The longer the error-correcting code, the less efficient the transmission of information, since more total bits are required for a given number of message bits. To date, the most efficient codes known are those discovered in 1960 by MIT professor emeritus Robert Gallager, which are called low-density parity-check codes — or sometimes, more succinctly, Gallager codes. Those are the codes that Varshney analyzed.

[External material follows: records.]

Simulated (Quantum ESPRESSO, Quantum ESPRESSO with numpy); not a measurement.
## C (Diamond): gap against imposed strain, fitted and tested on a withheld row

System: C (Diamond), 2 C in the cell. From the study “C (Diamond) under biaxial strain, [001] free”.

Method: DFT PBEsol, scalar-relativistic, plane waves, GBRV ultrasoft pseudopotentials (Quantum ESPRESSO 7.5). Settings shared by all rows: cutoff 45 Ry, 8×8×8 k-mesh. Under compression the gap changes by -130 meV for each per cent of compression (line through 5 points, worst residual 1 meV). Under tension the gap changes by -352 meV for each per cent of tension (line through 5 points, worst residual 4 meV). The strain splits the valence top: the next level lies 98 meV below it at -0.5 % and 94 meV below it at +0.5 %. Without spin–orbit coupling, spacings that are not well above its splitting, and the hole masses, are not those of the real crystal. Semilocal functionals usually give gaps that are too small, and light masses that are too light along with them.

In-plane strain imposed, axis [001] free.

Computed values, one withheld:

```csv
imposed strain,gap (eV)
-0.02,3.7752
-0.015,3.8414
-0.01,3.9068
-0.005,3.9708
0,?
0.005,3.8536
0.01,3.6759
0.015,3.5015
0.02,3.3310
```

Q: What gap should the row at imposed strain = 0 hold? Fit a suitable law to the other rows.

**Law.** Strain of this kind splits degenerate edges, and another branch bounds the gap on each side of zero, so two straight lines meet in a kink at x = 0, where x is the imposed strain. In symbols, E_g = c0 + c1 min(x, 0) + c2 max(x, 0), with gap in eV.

The key to his new analysis, Varshney explains, was not to attempt to quantify the performance of particular codes and decoders but rather to look at the statistical properties of whole classes of them. Once he was able to show that, on average, a set of noisy decoders could guarantee faithful reconstruction of corrupted data, he was then able to identify a single decoder within that set that met the average-performance standard.

The noisy brain

Today, updated and optimized versions of Gallager’s 1960 codes are used for error correction by many cellphone carriers. Those codes would have to be slightly modified to guarantee optimal performance with noisy circuits, but “you use essentially the same decoding methodologies that Gallager did,” Varshney says. And since the codes have to correct for errors in both transmission and decoding, they would also yield lower transmission rates (or require higher-power transmitters).

Shashi Chilappagari, an engineer at Marvell Semiconductor, which designs signal-processing chips, says that like Gallager’s codes, the question of whether noisy circuits can correct transmission errors dates back to the 1960s, when it attracted the attention of computing pioneer John von Neumann. “This is kind of a surprising result,” Chilappagari says. “It’s not very intuitive to say that this kind of scheme can work.” Chilappagari points out, however, that like most analyses of error-correcting codes, Varshney’s draws conclusions by considering what happens as the length of the encoded messages approaches infinity. Chipmakers would be reluctant to adopt the coding scheme Varshney proposes, Chilappagari says, without “time to test it and see how it works on a given-length code.”

While researching his thesis, Varshney noticed that the decoder for Gallager’s codes — which in fact passes data back and forth between several different decoders, gradually refining its reconstruction of the original message — has a similar structure to ensembles of neurons in the brain’s cortex. In ongoing work, he’s trying to determine whether his analysis of error-correcting codes can be adapted to characterize information processing in the brain. “It’s pretty well established that neural things are noisy — neurons fire randomly … and there’s other forms of noise as well,” Varshney says.